Many Newfoundland residents visited the park area every year to fish for salmon at Big Falls. In the early days it was a three to four day journey from St. John's to the Humber. Travel involved driving over dirt roads, travelling by train, taking a ferry across the Exploits River, and hiking approximately 1.6 kilometres to the Humber River.

As the park area has had an excellent reputation for salmon angling for many years, fishing stories about it abound. One fisherman tells the story of an American woman who caught a 17 kilogram salmon in the 1950's while fishing at Big Falls.

In the 1960's some families brought trailers so they could spend more time at the Humber River. Long before the area became a park, people camped in the section which is now the playground.

Fisherman who frequented the area came to know which spots were the best and they tended to always fish in "their own" areas. Piercy's Hole, Goosney's Rock and Wendy's Pool are just a few examples. Before salmon regulations came into effect, people could catch 20 to 30 salmon per season in the Humber.

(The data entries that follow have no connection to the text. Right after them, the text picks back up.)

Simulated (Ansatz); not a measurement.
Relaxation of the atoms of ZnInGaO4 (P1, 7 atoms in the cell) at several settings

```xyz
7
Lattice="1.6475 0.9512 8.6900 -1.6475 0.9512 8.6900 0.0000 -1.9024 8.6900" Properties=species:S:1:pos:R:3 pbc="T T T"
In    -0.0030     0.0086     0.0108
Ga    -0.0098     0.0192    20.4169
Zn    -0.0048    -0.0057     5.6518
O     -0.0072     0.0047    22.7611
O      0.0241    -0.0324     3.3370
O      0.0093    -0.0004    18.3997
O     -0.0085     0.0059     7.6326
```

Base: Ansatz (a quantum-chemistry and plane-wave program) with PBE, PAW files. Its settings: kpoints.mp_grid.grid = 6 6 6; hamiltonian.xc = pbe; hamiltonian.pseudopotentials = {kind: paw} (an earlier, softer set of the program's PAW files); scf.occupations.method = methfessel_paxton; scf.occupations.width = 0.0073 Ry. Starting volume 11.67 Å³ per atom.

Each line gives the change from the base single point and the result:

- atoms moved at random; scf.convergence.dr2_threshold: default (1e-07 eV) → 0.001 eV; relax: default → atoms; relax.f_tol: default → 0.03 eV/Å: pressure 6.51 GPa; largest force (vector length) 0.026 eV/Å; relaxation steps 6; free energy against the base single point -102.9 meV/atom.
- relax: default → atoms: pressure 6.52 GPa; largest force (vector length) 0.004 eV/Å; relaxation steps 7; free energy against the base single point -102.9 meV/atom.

In many forested areas of the park, evidence of logging can still be seen. This area, once important in the logging industry, provided pulpwood for the Bowater Pulp and Paper Company (now Corner Brook Pulp and Paper).

An area in the park referred to as "the landing" was once a well used place from which harvested pulpwood was dumped into the river for its 100 kilometre downstream journey to the mill at Corner Brook.